(first published November 15, 2009 on Cebu Daily News and inquirer.net, the website of the Philippine Daily Inquirer)
After the Last Supper in the Cenacle or Upper Room in Jerusalem, Jesus conversed with our Heavenly Father. Within a sparkling spiritual mosaic of adoration, thanksgiving, and petition known as his High Priestly Prayer, our Lord prayed for the unity of all his followers.
“I pray not only for them, but also for those who will believe in me through their word, so that they may all be one, as you, Father, are in me and I am in you, that they also may be in us, that the world may believe that you sent me,” Jesus said. (John 17:20-21)
Since apostolic times, oneness marked Christianity. In the year 431 however, the absence of the Assyrian Church of the East from the gathering of the world’s bishops in Ephesus led to that church’s estrangement from the Catholic Church until the time of Pope John Paul II.
In 451, the Oriental Orthodox Church and the Catholic Church split apart. In the Great Schism of 1054, the Catholic Church and the Eastern Orthodox Church also parted ways. In the 16th century, Christians led by Martin Luther, Huldrych Zwingli, John Calvin, and England’s King Henry VIII left the Catholic Church. Theological controversies and human pride were at the center of all these divisions.
By 2001, over 22,000 Christian denominations existed, said Zenaida Ligan, one of my social science professors at the University of the Philippines (UP). Free internet reference site Wikipedia reveals that today, the figure has ballooned to about 38,000.
The good news, thanks be to God, is that we live in the age of ecumenism, when Christians acknowledge that “division openly contradicts the will of Christ, scandalizes the world, and damages that most holy cause, the preaching of the Gospel to every creature.” (Second Vatican Council’s Decree on Ecumenism)

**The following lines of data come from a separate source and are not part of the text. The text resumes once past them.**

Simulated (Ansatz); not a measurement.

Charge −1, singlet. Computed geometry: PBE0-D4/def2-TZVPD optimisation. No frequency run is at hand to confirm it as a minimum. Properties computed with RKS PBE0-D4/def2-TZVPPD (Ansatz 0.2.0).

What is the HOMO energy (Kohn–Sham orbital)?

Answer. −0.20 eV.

Ecumenism comes from the Greek oikoumene. It means “the inhabited world.” “Home” is Orthodox Church Patriarch Bartholomew I of Constantinople’s preferred translation of oikoumene, so that Christians may understand ecumenism—against currents of division and in response to Jesus’ prayer for their unity—as rebuilding and restoring their broken home, the one Church of Christ.
Whenever I hear or read the word ecumenism, I remember clergymen, ministers, and pastors in assorted liturgical garb praying and working towards a common reading of Sacred Scripture and Sacred Tradition, as Eastern Orthodox and Catholic theologians did in Cyprus last October 16-23 and as Catholic and Anglican clergymen did more recently.
Catholics and Eastern Orthodox are straining towards consensus on “The Role of the Bishop of Rome in the Communion of the Church in the First Millennium.” This, when resolved, will go a long way towards healing the Great Schism.
Meanwhile, Pope Benedict XVI has established, through the apostolic constitution "Anglicanorum coetibus" and for Anglicans converting to Catholicism, bishop-led groups of churches using Anglo-Catholic rites and liturgies. This is aimed at mending the brokenness begun by Henry VIII's protest.
Beyond these, the word ecumenism reminds me of friends I met in UP Cebu: Brian of Christ’s Commission Fellowship, Jimvic of the Living Christian Church, Jedaiah of the Bible Baptist Church, Geraldine of Victory Christian Fellowship, and Mischelle and Mary Ann of Maranatha Christian Fellowship.
From a sensational secular perspective that often claims to be dispassionate (hence true), since we go to denominationally disconnected churches, a modicum of civility concealing rancor, if not mere good will, is expected to hold sway over our association.
Nothing could be farther from the truth.
Many of us contributed to “Amazing!” – UP Cebu’s pioneering inspirational journal from 2002-2003. Some of us visited each other’s churches and ate at one another’s homes when we were in college. Some of us planted trees, selected pet fish, went Christmas caroling, or walked miles of beach together. Today, most of us meet once a month in any of Cebu’s restaurants, to catch up on the events of our lives, critique current affairs, mull over other joint activities like visiting museums, and of course, share generally joyful meals.
I say “generally” because we do not minimize our differences or pretend that these do not exist. Oftentimes as we eat, I have had to account for the Holy Writ behind Catholic traditions like the Chair of Peter or veneration of the Blessed Virgin Mary. At such times, my joy turns into a deep hope for that day when our Lord, in the words of many a saint, shall be “all in all:” that day when, having partaken of the same Eucharistic sacrifice, Christians disagree at meals no more.
It is a fair hope. Come to think of it, the first celebration of the Holy Eucharist, the center of Christian communion, happened around a meal table, as our trysts do, and was surrounded by prayer – the act with which our meetings commence and by which our friendship is bound together, in the Name of the one and only Jesus Christ.
2 comments:
Christ prayed more than a thousand years ago that "they may be One"
Now, our separated brethren are coming home to Rome.
Praise alone to God. May he bless his bride (the Church).
Amen. And may He keep in invisible communion all Christians unable to go for visible communion.